THIS IS YOUR LAND
Take a hike — or a bike
THE BUREAU OF LAND MANAGEMENT (BLM) oversees thousands of acres of public land across Northern New Mexico. Ranging from the Río Chama Wild and Scenic River southwest of Taos to the Sabinoso Wilderness Area east of the Sangre de Cristo Mountains along the Canadian River, and from the bottom of the Río Grande Gorge to the tip top of Ute Mountain (10,093 feet) on the Colorado border, the BLM Taos office has a lot of ground to cover.

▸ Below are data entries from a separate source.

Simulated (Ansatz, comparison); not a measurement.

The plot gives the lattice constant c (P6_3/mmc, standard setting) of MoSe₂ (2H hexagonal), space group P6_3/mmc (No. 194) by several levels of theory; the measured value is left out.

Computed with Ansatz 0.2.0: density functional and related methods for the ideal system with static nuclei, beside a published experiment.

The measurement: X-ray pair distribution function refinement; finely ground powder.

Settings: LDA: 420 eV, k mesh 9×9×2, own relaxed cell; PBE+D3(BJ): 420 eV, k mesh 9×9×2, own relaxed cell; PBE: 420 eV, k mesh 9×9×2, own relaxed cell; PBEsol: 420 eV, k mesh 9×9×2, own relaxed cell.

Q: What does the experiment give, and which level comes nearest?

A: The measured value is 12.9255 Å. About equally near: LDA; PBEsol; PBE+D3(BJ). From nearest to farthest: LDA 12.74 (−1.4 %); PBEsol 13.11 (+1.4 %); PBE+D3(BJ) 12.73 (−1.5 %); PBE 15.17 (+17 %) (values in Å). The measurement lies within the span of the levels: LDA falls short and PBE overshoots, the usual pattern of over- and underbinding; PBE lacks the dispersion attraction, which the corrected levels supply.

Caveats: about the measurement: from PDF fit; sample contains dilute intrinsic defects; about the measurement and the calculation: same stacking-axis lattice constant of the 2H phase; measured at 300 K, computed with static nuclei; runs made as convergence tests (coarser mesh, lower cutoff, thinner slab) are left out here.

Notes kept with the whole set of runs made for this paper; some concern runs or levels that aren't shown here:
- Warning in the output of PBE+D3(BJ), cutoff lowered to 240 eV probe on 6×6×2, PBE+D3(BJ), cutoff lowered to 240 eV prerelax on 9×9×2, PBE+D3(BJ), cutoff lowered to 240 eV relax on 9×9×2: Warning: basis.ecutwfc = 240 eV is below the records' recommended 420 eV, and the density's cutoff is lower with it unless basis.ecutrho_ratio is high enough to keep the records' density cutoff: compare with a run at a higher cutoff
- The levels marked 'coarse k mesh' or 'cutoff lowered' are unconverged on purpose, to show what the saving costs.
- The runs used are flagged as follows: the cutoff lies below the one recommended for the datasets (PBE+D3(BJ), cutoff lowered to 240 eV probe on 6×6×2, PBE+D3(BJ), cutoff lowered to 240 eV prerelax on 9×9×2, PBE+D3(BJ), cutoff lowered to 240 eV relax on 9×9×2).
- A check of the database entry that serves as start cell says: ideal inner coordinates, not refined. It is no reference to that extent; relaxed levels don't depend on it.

The West Rim Trail is an easy, flat hike that follows the Río Grande from the Gorge Bridge.You can go as long as you like on the path. The entire trail is 9 miles each way. Mountain bikes are allowed here, as well. The trail comes close to the gorge at times and then veers farther away. The area is covered with black lava rocks — remnants of its volcanic past. From Taos Plaza, go north on Paseo del Pueblo Norte 4 miles. Turn left (west) at the signal at the intersection with U.S. Highway 64 and continue for 7 miles. Cross the Gorge Bridge and turn left (or south) into the rest stop immediately west of the bridge.
The BLM usually offers guided hikes in the Río Grande del Norte National Monument every fall but call the Taos BLM Office to be sure. The goal is to familiarize the public with all the magnificent treasures that make up the monument. Likewise, check first to be sure the fall guided hikes in October will be held. These popular day hikes offer deeper insights into all aspects of the national monument from geology, wildlife, archaeology, birding, botany and more.
Most hikes are on the weekends, but some hikes and events are scheduled during the week. Visit the monument website (blm.gov/nm/riograndedelnorte) for the time, date and description of what’s on the schedule that week. You can also call the Río Grande Gorge Visitor Center at (575) 751-4899, the Wild Rivers Visitor Center at (575) 586-1150 or the Taos BLM office at (575) 758-8851 to find out what’s on tap.
Carson National Forest
The BLM isn’t the only federal agency with holdings in Northern New Mexico. The 1.5-million-acre Carson National Forest is operated by the National Forest Service and also offers an amazing amount of hiking opportunities, such as the popular Devisadero Loop Trail 108, Columbine Canyon Trail #71, Italianos Canyon Trail #59 and Wheeler Peak. For a descriptive list of all the day-hiking trails, visit fs.usda.gov/recarea/carson/recreation.
Wheeler Peak: The top of New Mexico
The Taos Ski Valley area is home to the tallest mountain in New Mexico at 13,161 feet. To get there requires a long, steep hike, gaining almost 3,000 feet over 5 miles. It is challenging but the breathtaking views at the top and feeling of accomplishment are worth the effort.
The best time of year to summit Wheeler is late summer or early fall; this is the narrow window after the snow is mostly melted and before the next season of snow comes, so plan ahead.
There are two ways to get to the top: from Bull-of-the-Woods Trailhead (located off the top parking lot of TSV resort) or the Williams Lake side. For the Williams Lake approach, plan on about 4 hours for the ascent. Local hiking club members recommend you start early and get off the peak by 1 p.m. to avoid afternoon thunderstorms. The first 2 miles of trail pass through spruce and fir trees. A gradual climb brings you through a boulder field to Williams Lake. The trail to the peak begins just before reaching the lake.
From Taos Plaza, go north on Paseo del Pueblo Norte 4 miles. Turn right (east) onto Ski Valley Road (State Road 150). Continue through Arroyo Seco up to Taos Ski Valley; stay left at the first main parking lot and drive into the upper parking lots. Go up Twining Road and follow the dirt road for 2 miles; several switchbacks bring you to the parking lot at Deer Lane. Walk down the hill, past the Bavarian Restaurant and then uphill. Watch for the trail signs.